Monday, 11 June 2018

The NSW/QLD border geological mess and other matters - Talk at Binna Burra

This year marks the 85th birthday of the Binna Burra Wilderness Lodge in Southern Queensland. As part of the 85th celebrations the lodge has invited many people to give talks at the lodge between the 20th and 24th of June. There are many interesting science and nature talks open to the public on these days and two of the talks will have a geological theme. The Lodge is situated on the northern side of the Tweed volcano and the landscape and ecology of the area is intimately connected with the geological history of the area.
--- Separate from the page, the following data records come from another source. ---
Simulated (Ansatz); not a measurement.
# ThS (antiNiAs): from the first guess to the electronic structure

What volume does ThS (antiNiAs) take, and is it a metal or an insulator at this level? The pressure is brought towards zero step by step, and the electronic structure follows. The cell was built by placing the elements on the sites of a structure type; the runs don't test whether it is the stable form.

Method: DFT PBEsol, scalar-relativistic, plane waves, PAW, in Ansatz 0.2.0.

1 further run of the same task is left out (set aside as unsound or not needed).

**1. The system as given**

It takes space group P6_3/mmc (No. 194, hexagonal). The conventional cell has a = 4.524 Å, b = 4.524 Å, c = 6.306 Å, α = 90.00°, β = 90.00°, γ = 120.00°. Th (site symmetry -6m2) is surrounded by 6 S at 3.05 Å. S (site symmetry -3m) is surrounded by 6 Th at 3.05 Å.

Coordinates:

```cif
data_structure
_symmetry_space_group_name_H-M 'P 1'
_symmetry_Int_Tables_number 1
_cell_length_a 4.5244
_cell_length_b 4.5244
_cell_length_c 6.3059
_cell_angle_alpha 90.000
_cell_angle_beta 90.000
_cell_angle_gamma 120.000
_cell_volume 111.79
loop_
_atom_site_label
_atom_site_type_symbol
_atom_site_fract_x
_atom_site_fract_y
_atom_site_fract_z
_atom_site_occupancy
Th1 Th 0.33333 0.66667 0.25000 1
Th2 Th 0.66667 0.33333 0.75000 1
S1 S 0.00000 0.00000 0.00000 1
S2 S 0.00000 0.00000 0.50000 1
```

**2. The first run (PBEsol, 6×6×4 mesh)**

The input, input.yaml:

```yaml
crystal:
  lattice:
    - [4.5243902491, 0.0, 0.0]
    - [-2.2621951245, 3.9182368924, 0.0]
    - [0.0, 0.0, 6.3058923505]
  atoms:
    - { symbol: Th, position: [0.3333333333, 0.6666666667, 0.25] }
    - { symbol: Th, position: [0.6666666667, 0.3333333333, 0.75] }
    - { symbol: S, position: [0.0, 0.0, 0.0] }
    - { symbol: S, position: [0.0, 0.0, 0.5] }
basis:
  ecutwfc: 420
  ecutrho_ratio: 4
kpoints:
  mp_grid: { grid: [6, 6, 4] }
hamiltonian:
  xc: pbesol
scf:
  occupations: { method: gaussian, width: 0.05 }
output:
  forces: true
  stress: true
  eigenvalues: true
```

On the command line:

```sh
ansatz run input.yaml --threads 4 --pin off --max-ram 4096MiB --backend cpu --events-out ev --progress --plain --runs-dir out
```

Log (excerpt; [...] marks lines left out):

I will be giving a talk on the evolution of our understanding of the Tweed Volcano over the years and how politics can affect how we scientifically look at our part of the world. My talk will be on Friday 22nd June at 9.30am. On Sunday 24th, Warwick Willmott will be giving a more geology overview walk and talk including discussions on how the Tweed Volcano and Hawaiian Volcanoes have many similar characteristics.

UPDATE: Due to personal matters I have had to cancel my talk. The Talk by Warwick Willmott on Sunday is unaffected.

The details of my talk are as follows:

Talk title:
Our understanding of the Tweed Volcano: A Learning, Unlearning, Forgetful and Confused Experience.

The landscape of the NSW/QLD Border (Lamington and Tweed areas) being the result of a single volcanic centre, has been recognised formally for less time than the establishment of Binna Burra Lodge (only 70 years). Since this first realisation, many researchers have added to understanding of how the landscape has evolved. However, sometimes even in our modern and scientific world new knowledge can get lost, be ignored, or repeat old myths. This talk will cover some of the evolution of our understanding of the Tweed Shield Volcano and examine some of the persistent ‘popular science’ myths of this landscape.

For details of events being held at Binna Burra Wilderness Lodge you can visit their facebook page:


  1. This comment has been removed by a blog administrator.

  2. Hullo
    what do the preceding comments mean?
    Cunninghams Gap , Warwick Qld has this : "The dramatic escarpment of the Main Range is a remnant of a volcano that was active some 24 million years ago. The basalt lavas formed a gently sloping shield-shaped volcano, which may have been as high as 1400 m. The Main Range shield volcano once spread across the Fassifern Valley, probably as far as Mount Maroon, Boonah and even Ipswich, and west to Warwick.

    Prolonged erosion over 20 million years has removed mainly the eastern side of the volcano. The relatively steep gradients and greater erosive power of the eastwards-flowing streams rapidly eroded the volcanic lava to create a retreating escarpment, exposing intrusive plugs and dykes beneath. In contrast, the gentler western valleys, such as the Goomburra valley, and ridges have remained behind the escarpment to form today's Main Range."
    Do you agree with the size of that volcano? Should Ipswich Council reduce its area?